If I Were To Say "Brest-"

BE QUIET YOU SNICKERING PERVERTS!

I warn you, the Remote Nuclear Detonator needs a trial run.  Okay, you may be confusing today's title city with YES IT'S A CITY NOT A MIS-SPELLED FEMALE the port in France, which is quite understandable.  Art!


     The castle at Brest.  This city got a fearful knocking-about in the Second Unpleasantness, which reflects another Brest, except this one is at the other end of Europe.  Art!


     This is Brest in what we used to call "White Russia", which you may be more familiar with as 'Belorussia'.  I do hope this isn't too confusing.  Bear with me, there's lots more to come!

     Okay, let us cast our minds back to 1917, and thus let us prod Art with the electrically-aware staff of succour -


     Hmmm just about the opposite of what I wanted.

     OKAY! you may recall that Russia is a hard party to knock out of any international internecine competitions you may be having, such as the First Unpleasantness.  The Teutons managed to inveigle their Slavic cousins into a second revolution in the year 1917, after which they imposed what was seen globally as a swingeing, punitive, hateful and thoroughly unpleasant 'peace treaty'.  This was signed at Brest-Litovsk in March of 1918.  Which was basically the Ruffians admitting to being at fault, agreeing to pay off huge fines, suppling the Teuton's occupying army with food, passing the port to both port AND starboard, adjusting the calendar and adopting 31st Of June as National The Comsat Angels Day in perpetuity.  Art!

     

Perhaps not that last one

     This was a bitter pill to swallow as regards the Austro-Hungarians, since the Ruffians had been giving them a right shoeing since mid-1916.  The Teutons, who might be cads but whom weren't stupid, knew that the Bolshies would stab them in the back at the first opportunity, which meant keeping 150,000 Teuton soldiers ensconced on Ruffian soil as 'Oberkommando Ost'.

     Well now, what do we abruptly switch tracks to but "The Great War In Europe Deluxe", because Your Humble Scribe came across what seemed like an oddity.  Art!


No, that's not a typo.  Yes, '190 divisions'.  This will give you an idea of how big Continental warfare was back in the age of artillery.  Art!


     The Teuton counter mix.  There's about 240 divisions present here, with the cavalry divisions converted to infantry (bar one) and half a dozen randomly taken away since they would have been in Italy.  Just so we're clear.  Art!


     That's nearly all the German units deployed.  The black ones are 'Stosstrppen' divisions specially trained and equipped to carry out assaults.

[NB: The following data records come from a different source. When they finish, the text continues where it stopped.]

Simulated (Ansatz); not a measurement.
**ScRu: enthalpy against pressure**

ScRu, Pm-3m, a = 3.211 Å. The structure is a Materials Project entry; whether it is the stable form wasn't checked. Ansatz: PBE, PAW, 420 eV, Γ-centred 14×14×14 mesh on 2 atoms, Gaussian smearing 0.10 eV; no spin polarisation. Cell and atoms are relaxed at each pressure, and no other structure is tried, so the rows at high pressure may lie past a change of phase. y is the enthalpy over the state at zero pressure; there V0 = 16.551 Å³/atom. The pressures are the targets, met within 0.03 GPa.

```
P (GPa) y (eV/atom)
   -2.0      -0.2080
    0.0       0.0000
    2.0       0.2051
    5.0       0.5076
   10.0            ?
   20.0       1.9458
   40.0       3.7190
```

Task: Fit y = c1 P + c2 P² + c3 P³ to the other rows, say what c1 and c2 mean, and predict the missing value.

     This is the point at which I was thinking "190 units on the Western Front?" until the next day, when I realised that this is the 1918 Scenario and that Tsarist Ruffia had been removed, forcibly, from the conflict by the time this scenario begins.  In real life the Teutons had been frantically railroading their now-surplus troops westwards over winter to get ready for 'Kaiserschlacht', their war-winning offensive of March (they hoped).

     And yes, it's taken ages to place all those counters, especially after having to scrape the old Blu-Tak off them and apply new.


Magically Making Money 

As you may be aware, Conrad occasionally listens in to Ryan Kinel on Youtube, as he manifests an almost permanent state of vindicated righteous rancour, disses the 'Mainstream Media' and rarely posts anything more than 5 minutes long.  Art!


     Ryan's vitriolic diatribe of late was concerning the finance's of Disney's Marvel franchise, and most especially a film that came out in 2022: "Doctor Strange: The Multiverse Of Madness", because 'Forbes' magazine had gotten hold of recently-released British tax data about the film.  Art!


     You see, Hollywood likes to film in This Sceptred Isle because we give them lovely perks like tax breaks, and you will rarely (if ever) find anyone clamouring to pay more tax, not less.

     The downside is that the UK will eventually release lots of financial data concerning these films, which makes the bean-counters pale and nervous.  Art!

     Those are the numbers for Strangey 2.  Looks good, doesn't it?  Especially as Disney were claiming the film's budget was only (!) $250 million.  

     Hmmmm not according to 'Forbes'.  They say the final bill after adding in reshoots and post-production and advertising and promotion was really $414 million.  Numbers not looking so good now, hmmmm?  Don't forget the Box Office Returns Rule - at least 50% of those takings goes to the cinemas and in The Populous Dictatorship that figure can be 70%.  So the film made $477 million, meaning a profit of $63 million at the most favourable possible interpretation.  A lot more modest than the $217 million otherwise.

     Imagine that, a film studio not telling the truth - I'm shocked, I tell you, shocked!

"City In The Sky"

 Well, now we find out if Ace and Captain Kirwin did it right.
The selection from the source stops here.